The arbitrator also reduced the imposed demerit points from 60 to 40 and mandated that SJ return to his position without additional compensation.
SJ was initially hired by CN on June 30, 1998, in the Engineering – Track Department represented by the Steelworkers union. He resigned from the company on Aug. 10, 2004.
On Sept. 9, 2019, he was rehired by CN in an S&C position in the International Brotherhood of Electrical Workers (IBEW) bargaining unit.
His employment records account for both stints at CN.
Disciplinary measures and arbitration
CN played a video showing the consequences of SJ’s actions. It showed that large trees obscured drivers’ view of any approaching trains. The public, thus, relied completely on the railway crossing working properly.
“A dark van went through the intersection safely just before the train entered the crossing. A light van which followed was not so lucky,” the arbitrator wrote in the ruling.
“The train hit it right in the middle and pushed it down the tracks and out of the video’s frame. The incident was no doubt horrifying for the three passengers who had no warning a train was coming. Fortunately, the train was going 10mph on this section of the track and the van seemingly stayed upright as it was pushed down the track.”
Following the incident, CN imposed 60 demerit points on SJ, which led to his automatic dismissal. The IBEW contested the disciplinary action, arguing that 25 demerit points would be appropriate given the circumstances.
The arbitrator ruled that although SJ had committed a serious error, there was insufficient evidence to support CN’s claim that his actions were reckless, negligent, or showed an unwillingness to follow rules.
However, it noted the serious consequences for the passengers in the van.

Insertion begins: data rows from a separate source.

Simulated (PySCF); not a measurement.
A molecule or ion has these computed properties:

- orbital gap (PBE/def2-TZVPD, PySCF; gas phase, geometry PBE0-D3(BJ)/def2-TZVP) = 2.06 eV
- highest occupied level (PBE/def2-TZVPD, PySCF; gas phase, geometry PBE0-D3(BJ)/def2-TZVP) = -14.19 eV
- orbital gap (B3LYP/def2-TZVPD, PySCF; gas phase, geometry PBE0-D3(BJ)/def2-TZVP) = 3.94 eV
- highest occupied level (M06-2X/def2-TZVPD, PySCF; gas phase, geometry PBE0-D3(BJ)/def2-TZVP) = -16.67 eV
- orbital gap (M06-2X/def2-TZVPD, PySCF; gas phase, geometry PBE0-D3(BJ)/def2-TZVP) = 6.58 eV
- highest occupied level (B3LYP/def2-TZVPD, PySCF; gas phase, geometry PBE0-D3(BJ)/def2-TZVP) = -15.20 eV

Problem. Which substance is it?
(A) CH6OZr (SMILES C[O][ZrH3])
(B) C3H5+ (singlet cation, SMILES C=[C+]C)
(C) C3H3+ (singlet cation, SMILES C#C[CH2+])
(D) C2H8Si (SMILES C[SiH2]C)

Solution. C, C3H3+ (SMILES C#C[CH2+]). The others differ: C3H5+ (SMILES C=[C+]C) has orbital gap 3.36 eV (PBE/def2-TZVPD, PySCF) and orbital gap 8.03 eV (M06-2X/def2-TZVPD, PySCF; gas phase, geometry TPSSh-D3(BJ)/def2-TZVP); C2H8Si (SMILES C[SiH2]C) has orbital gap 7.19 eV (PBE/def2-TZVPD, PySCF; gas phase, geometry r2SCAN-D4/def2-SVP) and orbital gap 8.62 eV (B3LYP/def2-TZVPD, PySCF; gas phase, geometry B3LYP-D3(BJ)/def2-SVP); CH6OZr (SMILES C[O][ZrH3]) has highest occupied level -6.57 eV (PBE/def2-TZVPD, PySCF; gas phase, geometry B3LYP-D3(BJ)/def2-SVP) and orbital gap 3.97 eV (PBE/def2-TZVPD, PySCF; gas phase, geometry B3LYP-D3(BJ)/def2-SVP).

“One can imagine the terror they felt as they crossed a railway crossing which had no flashing warning lights only to have a train smash into them and push their vehicle down the track. That is clearly an aggravating factor in this case,” the arbitrator said. Luckily, there were no serious injuries.
Worker uncertain about task, had no previous discipline
The facts showed SJ was uncertain about the task he had to complete, and he made a significant mistake in asking his colleague about the wrong test. The fact he asked for help mitigates against a finding that he “shows no willingness to comply with the rules,” the arbitrator said.
Nor was there evidence he was a reckless and negligent employee. SJ had no previous discipline on his record, and he accepted responsibility for his actions and indicated what he would do in the future.
It also noted that SJ was not a new employee — pointing to his earlier stint at CN. He had a total of nine years’ service, meaning “he is not the short service employee one might otherwise have initially assumed” when looking at the 2019 rehire date.
As a result, the arbitrator ordered CN to reinstate SJ without compensation and reduced the 60 demerit points to 40 on his disciplinary record.